Reputation: 533
I'm using Spark 2.4.0 on EMR and trying to store simple Dataframe in s3 using AWS Glue Data Catalog. The code is below:
val peopleTable = spark.sql("select * from emrdb.testtableemr")
val filtered = peopleTable.filter("name = 'Andrzej'")
filtered.repartition(1).write.format("hive").mode("append").saveAsTable("emrdb.testtableemr")
Above code works as expected- data is filtered and stored in s3 directory that is linked with AWS Glue table emrdb.testtableemr. The issue I got is: although it works correctly it still throws below exception
scala> filtered.repartition(1).write.format("hive").mode("append").saveAsTable("emrdb.testtableemr")
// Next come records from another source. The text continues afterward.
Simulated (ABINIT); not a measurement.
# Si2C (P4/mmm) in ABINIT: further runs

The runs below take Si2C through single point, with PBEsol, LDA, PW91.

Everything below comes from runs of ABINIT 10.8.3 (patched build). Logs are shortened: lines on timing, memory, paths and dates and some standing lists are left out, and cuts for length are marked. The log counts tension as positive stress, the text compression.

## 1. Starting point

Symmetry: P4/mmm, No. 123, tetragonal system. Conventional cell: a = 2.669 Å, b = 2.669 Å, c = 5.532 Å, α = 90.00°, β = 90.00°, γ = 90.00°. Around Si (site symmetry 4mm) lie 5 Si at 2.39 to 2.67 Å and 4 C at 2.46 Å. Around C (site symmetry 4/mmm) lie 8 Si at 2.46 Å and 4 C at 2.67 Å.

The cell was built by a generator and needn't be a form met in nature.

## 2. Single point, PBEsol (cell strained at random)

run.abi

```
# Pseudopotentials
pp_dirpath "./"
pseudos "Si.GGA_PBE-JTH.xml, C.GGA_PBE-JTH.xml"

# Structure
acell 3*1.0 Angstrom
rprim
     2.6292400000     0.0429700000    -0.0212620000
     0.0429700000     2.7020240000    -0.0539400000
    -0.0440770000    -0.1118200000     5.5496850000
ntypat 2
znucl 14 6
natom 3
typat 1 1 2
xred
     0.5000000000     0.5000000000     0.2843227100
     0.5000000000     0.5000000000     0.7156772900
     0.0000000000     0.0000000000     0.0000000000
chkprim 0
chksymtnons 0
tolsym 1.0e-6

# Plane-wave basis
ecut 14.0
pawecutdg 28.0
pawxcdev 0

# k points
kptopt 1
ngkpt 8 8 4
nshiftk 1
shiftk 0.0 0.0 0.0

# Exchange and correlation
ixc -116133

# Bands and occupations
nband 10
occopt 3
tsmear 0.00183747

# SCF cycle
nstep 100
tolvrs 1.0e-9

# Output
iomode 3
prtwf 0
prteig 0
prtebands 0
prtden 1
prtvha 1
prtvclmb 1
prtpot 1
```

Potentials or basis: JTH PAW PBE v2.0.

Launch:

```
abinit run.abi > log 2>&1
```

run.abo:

org.apache.spark.sql.AnalysisException: java.lang.IllegalArgumentException: Can not create a Path from an empty string;
at org.apache.spark.sql.hive.HiveExternalCatalog.withClient(HiveExternalCatalog.scala:106)
at org.apache.spark.sql.hive.HiveExternalCatalog.loadTable(HiveExternalCatalog.scala:843)
at org.apache.spark.sql.catalyst.catalog.ExternalCatalogWithListener.loadTable(ExternalCatalogWithListener.scala:159)
at org.apache.spark.sql.hive.execution.InsertIntoHiveTable.processInsert(InsertIntoHiveTable.scala:259)
at org.apache.spark.sql.hive.execution.InsertIntoHiveTable.run(InsertIntoHiveTable.scala:99)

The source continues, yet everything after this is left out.